The facts for this, but not the legal conclusions, come from a daily briefing on war security matters, published on 18 January, 2007, on GovExec.com. It begins by recounting the fact that this week, Attorney General Gonzales “took heat” from the Senate Judiciary Committee about “the federal government’s domestic electronic eavesdropping program and the Pentagon’s use of an anti-terrorism law to collect financial records of U.S. citizens.”
This is the ACLU spin on this particular situation. As factual descriptions have repeatedly made clear, there is not, and never has been, any “domestic eavesdropping.” Electronic messages were intercepted outside the US – which is not forbidden by any US law. And the targeted messages were either to, from, or between individuals who were suspected of being involved in terrorism. Many of the suspect phone numbers or other references came from captured individuals on the battlefield, or from their computers or cell phones.
Any US administration which did not use these electronic capacities to identify would-be terrorists inside the US and thwart their plans, would properly be accused of incompetence and contributing to the future loss of American lives.
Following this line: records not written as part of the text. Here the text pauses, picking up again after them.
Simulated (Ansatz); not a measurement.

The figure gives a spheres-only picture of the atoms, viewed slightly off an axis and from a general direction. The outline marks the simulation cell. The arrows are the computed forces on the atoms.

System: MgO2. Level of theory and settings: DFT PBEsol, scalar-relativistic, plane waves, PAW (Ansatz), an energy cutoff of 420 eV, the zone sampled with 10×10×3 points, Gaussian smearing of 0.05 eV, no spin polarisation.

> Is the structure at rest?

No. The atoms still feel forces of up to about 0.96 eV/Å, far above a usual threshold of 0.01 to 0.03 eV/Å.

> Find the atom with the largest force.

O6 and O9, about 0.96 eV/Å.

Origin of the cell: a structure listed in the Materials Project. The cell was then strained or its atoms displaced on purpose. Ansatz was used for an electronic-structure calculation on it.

Attorney General Gonzales announced that future activities in this area would be supervised by a special National Security Court. Although some Senators complained that “it took a long time for this to be done,” General Gonzales explained that it could not be done until the Court itself developed procedures for immediate action, when there is a threat of immediate attack. The Court has now done this.
Even this step is apparently unsatisfactory to the ACLU. “The legality of this unprecedented surveillance program should not be decided by a secret court in one-sided proceedings” ACLU lawyer Ann Beeson said.
The net result of this is that all pending ACLU legal challenges to the international intercepts – not domestic eavesdropping – should be dismissed with prejudice.